Recently, a host of prospective rental reforms were announced by the Victorian Government in a bid to make the rental market fairer for tenants.
Across 14 proposed reforms – addressing everything from notices to vacate through to tenants with pets – the Government are looking to renegotiate the leasing market as we know it. In today’s blog, Think Property & Co opine on the proposed changes, and how they might affect the wider economy – landlords and tenants included.
Tenant Modifications
The proposed changes notably feature a relaxed approach to modifications within a lease property – allowing tenants the freedom to make ‘minor modifications’ to a home. In reality, this liberty would soon have tenants up ladders, painting walls pink to match their new couch – or attempting to hang new light fittings. By encouraging this ‘freedom’, we’re potentially putting tenant safety at risk – as not everybody has the skills required to carry out modifications without professional assistance. This will impact on the level of insurance required for the property, should falls or injuries occur as a result. Additionally, there’s scant detail on rectifying modifications to leased properties upon their return to the landlord. Who will be responsible for repainting pink walls, haphazardly concreted courtyards and similar?

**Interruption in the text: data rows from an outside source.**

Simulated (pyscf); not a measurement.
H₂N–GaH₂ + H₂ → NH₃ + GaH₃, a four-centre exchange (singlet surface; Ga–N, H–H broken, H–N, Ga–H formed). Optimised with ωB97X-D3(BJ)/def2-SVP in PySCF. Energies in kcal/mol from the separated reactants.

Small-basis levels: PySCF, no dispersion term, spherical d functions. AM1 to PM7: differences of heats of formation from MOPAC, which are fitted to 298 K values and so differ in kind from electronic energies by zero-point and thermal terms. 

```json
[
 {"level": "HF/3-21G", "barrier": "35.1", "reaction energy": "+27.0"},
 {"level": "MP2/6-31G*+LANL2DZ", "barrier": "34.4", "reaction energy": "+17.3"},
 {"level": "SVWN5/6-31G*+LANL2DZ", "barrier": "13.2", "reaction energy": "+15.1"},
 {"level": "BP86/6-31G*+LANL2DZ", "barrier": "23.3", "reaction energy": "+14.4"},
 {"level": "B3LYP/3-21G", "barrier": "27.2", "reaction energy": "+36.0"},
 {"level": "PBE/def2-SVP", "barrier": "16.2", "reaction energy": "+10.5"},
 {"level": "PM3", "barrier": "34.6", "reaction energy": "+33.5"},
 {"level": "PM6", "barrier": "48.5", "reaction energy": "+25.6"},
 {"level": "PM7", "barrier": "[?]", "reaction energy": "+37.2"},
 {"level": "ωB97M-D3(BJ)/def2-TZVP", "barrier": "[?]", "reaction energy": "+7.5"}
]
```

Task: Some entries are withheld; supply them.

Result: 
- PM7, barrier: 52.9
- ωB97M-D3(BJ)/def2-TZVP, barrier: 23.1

Disclosure of Intention to Sell
The reforms also recommend there should be a pre-contractual disclosure by landlords regarding asbestos in a property, and any intention to sell in the future. Asbestos being present in a home is a health issue that should be addressed – but a landlord’s intention to sell is a different matter. Quite often, a landlord may only realise half way through a lease that they need to sell. They will be unable ti disclose intention to sell simply because they don’t intend to sell at the time of letting. Selling mid-lease isn’t ideal, and landlords will usually only do so for personal reasons. Whether their need to sell is the result of a marriage breakdown or financial difficulty, a landlord should be able to sell their asset when they must. This doesn’t affect the agreed-upon duration of any signed lease, naturally.
Rental Increase Restrictions
There are proposed restrictions on rental increases, too. Rather than being able to request a rental increase every six months, the proposed measure restrict landlords to rental increases once annually. While this may sound like a good outcome for tenants, in reality it merges two incremental rises into one larger single increase, making the management of cash flow more challenging.
Pets in Rental Properties
The most notable of the reforms concerns pets. Currently, landlords have the right to refuse pets of any kind in their investment properties – but new laws would give all tenants the right to keep pets in their leased property, with landlords only able to refuse with ‘good reason’. The issue of most concern here is suitability and capacity. Not every property is designed for pets, and not every tenant is equipped to provide the care that animal needs. With more people working longer hours, pets can be left alone for hours on end. Their isolation increases the risk of damage to carpets, walls and furniture – in addition to the potential of disruption to neighbouring dwellings. As property managers, we have found pets abandoned in properties on numerous occasions, ruining brand new floors and carpets.
Other Changes of Note
Other proposed reforms include restrictions on notices to vacate, and caps to bonds. Caps to bonds are particularly counter-intuitive, as the introduction of more pets into the rental market should bring with it a suitably larger bond to account for any potential damages. Along with changes to rental ‘bidding’, blacklisting dodgy landlords, early bond release and faster tenant reimbursement for urgent repairs – the leasing landscape in Victoria is on the cusp of momentous change.
At Think Property & Co, our experienced team of property managers acknowledges that some of these changes may be beneficial – but further consultation with the industry should be undertaken before reforms come into law. All new measures should be in both the landlords’ bet interests – and the tenants – remembering that the landlord is bearing most financial risk.